ATC CDA2 Mk2 CD player/DAC/preamp Page 2
Extensive Reworking
What’s new here? Well, the obvious things are on the input side – both the USB and the 3.5mm stereo socket have been added, but the CDA2 Mk2 is also the result of extensive reworking under the lid. The AKM DAC is new, as is the TEAC-supplied transport, chosen for faster seek times, lower mechanical noise and improved error correction, while the power supply has gained nine extra voltage regulators and better decoupling. The input/output gain stages have been upgraded with discrete op-amps in six blocks – two for input buffering and four to deliver the balanced output.
The output section is also designed to drive long cable runs, as might be the case when, for example, the CDA2 Mk2 is connected directly to a pair of active speakers. ATC says it’s good for balanced cables of up to 50m, which should be adequate for even the largest room. Other gains are brought about by more meticulous construction, including hand-soldering of components, each unit being assembled by a single ATC employee, while the headphone amp has also been upgraded, to give it better drive for tricky loads. The package is completed by a comprehensive IR remote control, handling all the CDA2 Mk2’s functions, a neat touch here being a ‘CD standby’ button to turn off the disc section when listening to other inputs, thus reducing the potential for noise and vibration.
A Joy To Use
ATC recommends J River Media Centre 22 for playback on both Windows and Mac OS X, and provides illustrations in the user manual for the optimum set-up for the best possible sound. Mind you, it also recommends Windows 7-based PCs, and El Capitan for Macs, saying that was how the CDA2 Mk2 was developed, but I had no problems running it with Windows 10 and more recent OS X versions – most of my Macs now run either Sierra or High Sierra – along with playback software including Amarra and Audirvana.

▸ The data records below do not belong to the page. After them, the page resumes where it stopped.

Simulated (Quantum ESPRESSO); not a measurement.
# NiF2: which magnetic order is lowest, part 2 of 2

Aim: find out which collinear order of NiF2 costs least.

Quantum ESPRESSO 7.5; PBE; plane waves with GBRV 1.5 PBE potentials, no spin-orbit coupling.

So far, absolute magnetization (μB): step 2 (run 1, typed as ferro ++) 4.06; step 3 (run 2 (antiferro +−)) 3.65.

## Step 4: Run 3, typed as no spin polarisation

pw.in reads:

What’s clear, however you feed the CDA2 Mk2, is that this unusual hybrid device sounds very special indeed, whether playing discs, receiving audio via its S/PDIF inputs, connected via its analogue ins or handling hi-res audio from a computer. Simply, there is a rightness and directness about the sound, with tight, powerful bass, a clean, informative midband and a treble that’s as explicit as it is sweet, all suggesting that the CDA2 Mk2 is just letting the music through, and not messing with it in the process. It’s this neutrality that makes it a joy to use – it is amazing how its ‘nothingness’ can prove highly addictive! You could pay a lot more for a CD player, DAC and preamp and still find the components imposing something of themselves on the sound. That this (relatively) affordable combination offers so much and yet adds or removes so little is a major achievement by ATC’s engineers.
Fresh As A Daisy
For an indication of that in action, I needed look no further than the eponymous debut album by The B52’s, already eight years old when it appeared on CD in 1987 [Island Records CID 9580]. Yes, some saw the ‘High Fidelity’ logo on the cover as a joke, given the snappy, jerky rhythms, dense mixes and campy vocals, but the album lives up to the description right from the opening riff of ‘Planet Claire’, and the CDA2 Mk2 delivers it with real drive and a wide open view of the layers of the recording, charging through the album’s paltry 39-minute playing time with such verve that it seems to be over almost before it’s started.
This front end may come out of a studio heritage, but it knows how to have a good time, and there’s nothing anonymous or ‘technical’ about the way it plays music.
The same is very much in evidence with Pink Floyd’s Wish You Were Here, in DSD64 [from EMI 5099952243325], played in via the USB input. The crisp resolution of the CDA2 Mk2’s digital section allows the lumbering rhythms of ‘Have A Cigar’ to power out into the room, while making every detail of the lyrics and recording plain to hear. Meanwhile its unfettered dynamics are perfectly suited to the slow burn of ‘Shine On You Crazy Diamond’ before it lets the guitar riffs scream out with fine attack.
Get somewhat spikier with Elvis Costello And The Attractions’ Armed Forces album [Imp Records FIEND 21], now unfathomably almost at its 40th birthday, and the gutsy Nick Lowe production combined with the still punky charge of the band on tracks such as ‘Oliver’s Army’ and ‘Goon Squad’ is meat and drink for the wide-open ATC sound.
It’s an album on which you can hear Costello’s sound changing, his voice opening up, the songs still hard-hitting lyrically but now becoming more layered with keyboards, more guitars and harmonies. Here it comes up fresh as a daisy, reminding you what all the fuss was about back in 1979.
Come bang up to date with Beth Hart & Joe Bonamassa’s Black Coffee [Provogue PRD75445], an album that looks dynamic range in the face and laughs, and the CDA2 Mk2 lets the full-on, ‘bouncing off the limiters’ effect thunder through with all its melodrama intact. It ain’t pretty, but boy is it effective!
Hi-Fi News Verdict
The music centre, ATC style: the CDA2 Mk2 may have all the air of ‘a horse designed by committee’, as it does so much, but this is more thoroughbred than camel, with a wide-open sound, masses of detail and unrestrained slam. It makes a fine partner for power amps and active speakers alike, getting on with the business of delivering the music without adding or subtracting anything. If it does all you need, it’s a bargain.